No parallels with U.S.
Eric Beauchesne, Canwest News Service Published: Monday, January 05, 2009 Brett Gundlock/National PostSold signs on house in Toronto.
OTTAWA - The Canadian housing market is cooling but is not facing a U.S. style meltdown, builders here say.
"A few commentators have drawn a parallel between the Canadian housing situation and the extreme difficulties in the housing market in the United States," the Canadian Homebuilders say in a report Monday that dismisses such comparisons.
"There is absolutely no merit in drawing such a parallel," it said in a report that contends the pace of housing construction in Canada is merely returning to a level that is consistent with underlying housing requirements following the boom of recent years.
"The housing situation in Canada is totally different from that of the U.S.," it said. "There will be some price moderation in some markets, but there is nothing to suggest that housing markets in Canada are vulnerable to the oversupplies and plunging prices that characterize many markets in the U.S.
"We did not experience the same housing boom conditions that occurred in the U.S., and there is no reason to expect that we are in for the serious pain they are currently suffering," it said.
The moderation of house prices will improve affordability and create opportunities for first-time home buyers, it said. Meanwhile, existing homeowners have little to fear.
"For those selling a home and buying another, the moderation of housing prices should be relative - there should be no significant gain or loss from the easing of house prices," it said.
"For those who have owned a home for some period, their equity will be substantial, given the rising prices of the past few years," it said. "For those who purchased their home recently, there should be few worries about a modest temporary reduction in value."

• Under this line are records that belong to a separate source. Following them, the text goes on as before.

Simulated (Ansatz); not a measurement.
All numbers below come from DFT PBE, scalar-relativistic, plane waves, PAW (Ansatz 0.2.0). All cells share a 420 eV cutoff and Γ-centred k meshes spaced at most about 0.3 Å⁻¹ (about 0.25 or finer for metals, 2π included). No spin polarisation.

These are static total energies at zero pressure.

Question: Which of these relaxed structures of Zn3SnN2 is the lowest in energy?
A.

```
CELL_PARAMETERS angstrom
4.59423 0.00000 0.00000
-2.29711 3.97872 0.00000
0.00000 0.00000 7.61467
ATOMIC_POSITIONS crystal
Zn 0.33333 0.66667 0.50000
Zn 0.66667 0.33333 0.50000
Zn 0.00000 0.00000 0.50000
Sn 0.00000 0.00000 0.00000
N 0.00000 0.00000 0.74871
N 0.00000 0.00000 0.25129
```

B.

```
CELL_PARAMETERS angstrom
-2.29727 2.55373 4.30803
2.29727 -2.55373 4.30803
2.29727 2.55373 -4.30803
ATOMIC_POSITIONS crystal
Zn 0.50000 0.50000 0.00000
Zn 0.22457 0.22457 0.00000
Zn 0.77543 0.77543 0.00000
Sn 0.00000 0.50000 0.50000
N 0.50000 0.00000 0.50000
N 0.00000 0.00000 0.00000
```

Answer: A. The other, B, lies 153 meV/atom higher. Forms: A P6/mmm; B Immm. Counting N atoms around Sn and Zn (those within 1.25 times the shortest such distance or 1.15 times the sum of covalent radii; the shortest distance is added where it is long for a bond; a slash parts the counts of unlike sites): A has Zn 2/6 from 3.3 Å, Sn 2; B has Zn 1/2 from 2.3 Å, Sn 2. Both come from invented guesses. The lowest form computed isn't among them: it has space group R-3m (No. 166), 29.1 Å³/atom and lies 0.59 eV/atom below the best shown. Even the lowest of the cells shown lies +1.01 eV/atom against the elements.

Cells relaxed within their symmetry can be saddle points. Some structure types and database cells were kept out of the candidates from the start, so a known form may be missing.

To support its argument that the Canadian housing market is not going the way of the U.S. market, it cited a variety of differences:
• Unlike in the U.S., underwriting standards for qualifying mortgage borrowers in Canada have been maintained at prudent levels resulting in mortgage borrowers here being much more creditworthy;
• Canadian mortgage lenders never offered low initial ‘teaser' rate mortgages that led to most of the difficulties for mortgage borrowers in the U.S.;
• Most mortgages in Canada are held by their original lender, not packaged and sold to third parties as is typical in the U.S., and consequently, Canadian mortgage lenders have a vested interest in ensuring that their mortgage borrowers are creditworthy and not likely to default;
• Only 0.3% of Canadian mortgages are in arrears versus 4.5% in the U.S. and what even before the start of the U.S. housing meltdown two years ago was 2%;
• Canadians tend to pay down their mortgage faster than in the U.S. where mortgage interest is deductible from taxes, which encourages U.S. homeowners to take equity out of their homes to finance other spending, a difference that is reflected in the fact that in Canada mortgage debt accounts for just over 30% of the value of homes, compared with 55% in the U.S.
In Canada, home prices are down 9.8% from a year earlier, compared with an 18% drop in the U.S. from what were already deeply depressed prices a year ago, the latest real estate industry figures show.
Most analysts here agree that Canada should avoid a U.S. style housing market meltdown.
Michael Gregory, senior economist with BMO Capital Markets, said recently that "we won't even come close" to what is happening in the U.S. thanks to stronger employment and income growth here as well as banking system that "continues to make mortgages" available to Canadian consumers.
But he cautioned that if unemployment rises in Canada, there will be a larger fallout for the domestic housing market.
"Anyway you slice it, if you don't have a job, you can't get a mortgage and you can't buy a house," Mr. Gregory said.